Protection of Product Shapes Remains Difficult in the EU

By Maria A. Savio

We chocoholics in the U.S. surely recognize the three-dimensional shape of a chocolate-covered wafer bar confection having the form of two or four trapezoidal fingers as a “Kit Kat®” chocolate bar, even if it seems that the shape is not registered as a trademark in the U.S. After all, the product is sold globally and has been sold in Britain since 1935, albeit under a different brand name initially.

Even if the Kit Kat® brand name itself is both registered and well known, Nestle, the global owner and producer of the KitKat® bar (except in the U.S. where the product is made under license by Reese’s, a Hersey Company), has had a very difficult time protecting the shape of the product itself in Europe. The 4 fingered Kit Kat shape which is the subject of Nestle’s registration in the EU (split in half) is shown below:

Although it first filed to register its rights in the shape in 2002 for “Sweets; bakery products; pastries; biscuits; cakes; waffles,” Nestle did not obtain a registration until 2006 after it made a showing of acquired distinctiveness before the European Union Intellectual Property Office (EUIPO, then OHIM) to get the registration. Like in the U.S., product shapes are not inherently distinctive and acquired distinctiveness must be shown.

Mondelez International (the new name of the company owning the former Kraft’s snack foods brands, including the Cadbury, Oreo and Milka brands), which is protecting its Norwegian KVIKK LUNSJ “Quick Lunch” product and its Belgian Leo bar branded under the MILKA label, was not pleased with the issuance of the product shape registration to Nestle and asked the EUIPO to declare Nestle’s registration invalid. Mondelez’ chocolate confections are both very similar in shape and shown below:

The EUIPO refused to expunge the registration because it was of the view that the shape had acquired distinctive character through the use that had been made of it in the EU.
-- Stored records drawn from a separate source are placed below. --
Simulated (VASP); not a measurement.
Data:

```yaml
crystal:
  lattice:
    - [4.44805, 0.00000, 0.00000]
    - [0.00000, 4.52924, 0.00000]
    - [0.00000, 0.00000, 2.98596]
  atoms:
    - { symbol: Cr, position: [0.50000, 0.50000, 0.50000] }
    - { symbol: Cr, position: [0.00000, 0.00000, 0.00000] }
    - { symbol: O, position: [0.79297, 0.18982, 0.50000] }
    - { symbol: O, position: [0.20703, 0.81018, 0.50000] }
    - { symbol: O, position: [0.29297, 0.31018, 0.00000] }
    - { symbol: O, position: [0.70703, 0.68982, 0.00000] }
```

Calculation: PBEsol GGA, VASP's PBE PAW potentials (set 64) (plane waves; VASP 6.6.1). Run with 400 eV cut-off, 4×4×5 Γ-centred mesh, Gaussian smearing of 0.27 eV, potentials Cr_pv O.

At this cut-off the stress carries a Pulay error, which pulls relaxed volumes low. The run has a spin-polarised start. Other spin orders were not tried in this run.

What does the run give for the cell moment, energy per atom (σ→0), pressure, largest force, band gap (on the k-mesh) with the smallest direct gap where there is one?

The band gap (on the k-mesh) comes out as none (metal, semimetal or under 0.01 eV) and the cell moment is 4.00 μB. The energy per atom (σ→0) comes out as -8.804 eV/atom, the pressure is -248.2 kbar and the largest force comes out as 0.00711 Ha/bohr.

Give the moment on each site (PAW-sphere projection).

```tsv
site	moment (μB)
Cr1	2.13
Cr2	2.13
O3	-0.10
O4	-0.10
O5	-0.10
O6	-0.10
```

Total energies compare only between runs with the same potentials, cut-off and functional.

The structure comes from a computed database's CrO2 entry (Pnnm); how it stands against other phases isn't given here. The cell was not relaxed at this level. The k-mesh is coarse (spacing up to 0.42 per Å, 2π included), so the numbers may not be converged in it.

Mondelez continued its challenge and in 2016 prevailed in the General Court of the EU, which ordered the EUIPO to annul its decision. It considered that the EUIPO erred in law in finding that the mark at issue had acquired distinctive character through use in the EU, when use had only been proven for part of the territory of the EU, namely only in Denmark, Germany, Spain, France, Italy, the Netherlands, Austria, Finland, Sweden, and the UK. The General Court said Nestle also had to  show distinctiveness in Belgium, Ireland, Greece and Portugal.

Nestle, Mondelez and the EUIPO all appealed the General Court’s opinion to the European Court of Justice (ECJ).  In its decision, the ECJ technically rejected Mondelez’ appeal but in fact favored its position. As a result of its decision in late July 2018, while Nestle maintains its registration for the time being, the ECJ has ruled that Nestle must also make a showing before the EUIPO that the product shape is distinctive in Belgium, Greece, Ireland and  Portugal. What is odd is that the distinctive character need not be established by separate evidence in each individual member state of the EU. Rather, for certain goods and services, “the economic operators have grouped several Member States together in the same distribution network and have treated those Member States, especially for marketing strategy purposes, as if they were one and the same national market. In such circumstances, the evidence for the use of a sign within such a cross-border market is likely to be relevant for all Member States concerned.”

The story goes that the Kit KAT ® “chocolate crisp” confection was invented to make it more affordable for the working man, and that the wafer was added to “fill” the product and keep the price below that of a solid chocolate bar. The wafer took on a life of its own and changed the sensory experience from one of eating chocolate to one of eating a chocolate wafer cookie, and so its popularity grew and grew. Billions of bars are made and consumed each year. Who knew that so many legal dollars would be spent to protect and defend against a “more affordable” shape?